To date, Goldman’s digital brand Marcus has generated $55 billion in low-cost retail deposits and $5 billion in loans, executives said. However, it has also lost roughly $1.3 billion since its launched in 2016, and analysts were eager to know when Goldman could expect to break even on it.
Chairman and CEO David Solomon stressed that initiatives like Marcus and a new cobranded credit card with Apple were medium- and long-term investments, and he promised more strategic details next year. He also addressed concerns about Marcus when he answered an analyst’s question about whether competitors were underestimating Goldman’s consumer push.
“This firm over time has a good track record of building businesses that are successfully integrated into the firm and really succeed all the time,” Solomon said, pointing to other business lines, including asset management and its investing platform. “We're focused on proving ourselves over time. We're focused on our clients and we're less focused on competitive views on these issues.”
Goldman Sachs operates a consumer deposit business and an unsecured installment loan under its digital brand Marcus. Goldman also launched a co-branded credit card with Apple in August. After JPMorgan Chase said in June that it would wind down its own digital bank Finn, Goldman Sachs executives said they intend to avoid that same fate for Marcus.

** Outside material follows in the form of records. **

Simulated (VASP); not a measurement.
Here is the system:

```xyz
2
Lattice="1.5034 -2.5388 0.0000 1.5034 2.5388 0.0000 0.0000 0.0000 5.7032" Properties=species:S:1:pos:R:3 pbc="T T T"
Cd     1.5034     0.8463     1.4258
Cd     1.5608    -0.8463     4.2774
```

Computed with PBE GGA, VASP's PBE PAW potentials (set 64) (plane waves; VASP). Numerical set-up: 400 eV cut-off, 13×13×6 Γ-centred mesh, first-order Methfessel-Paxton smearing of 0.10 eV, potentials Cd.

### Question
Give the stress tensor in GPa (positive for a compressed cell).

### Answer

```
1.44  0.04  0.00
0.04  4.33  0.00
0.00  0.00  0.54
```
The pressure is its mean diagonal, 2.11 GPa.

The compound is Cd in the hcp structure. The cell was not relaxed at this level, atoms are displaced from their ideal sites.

Overall, Goldman’s third quarter net earnings slid 26% to $1.88 billion from a year earlier. Earnings per share of $4.79 missed the mean estimate of analysts polled by FactSet Research Systems by 2 cents.
Net revenues in its investment banking business fell 15% to $1.69 billion in the third quarter. Net revenues in its investing and lending unit fell 17% to $1.68 billion. Another factor in Goldman’s earnings miss was a $267 million net loss in public equity investments in companies like Uber, Avantor Inc. and Tradeweb Markets.
Goldman’s stock price didn’t suffer for the news, though: At midday Tuesday, it had ticked up 2.4% to $206.60.
Its provision for credit losses also rose 67% on a yearly basis to $291 million. Chief Financial Officer Stephen Scherr said that the increase was a result of “idiosyncratic corporate impairments.”
He added that loan-loss provisions for Marcus remained flat on a quarterly basis and said that that unsecured portfolio was “now performing much more in line” with Goldman’s initial expectations.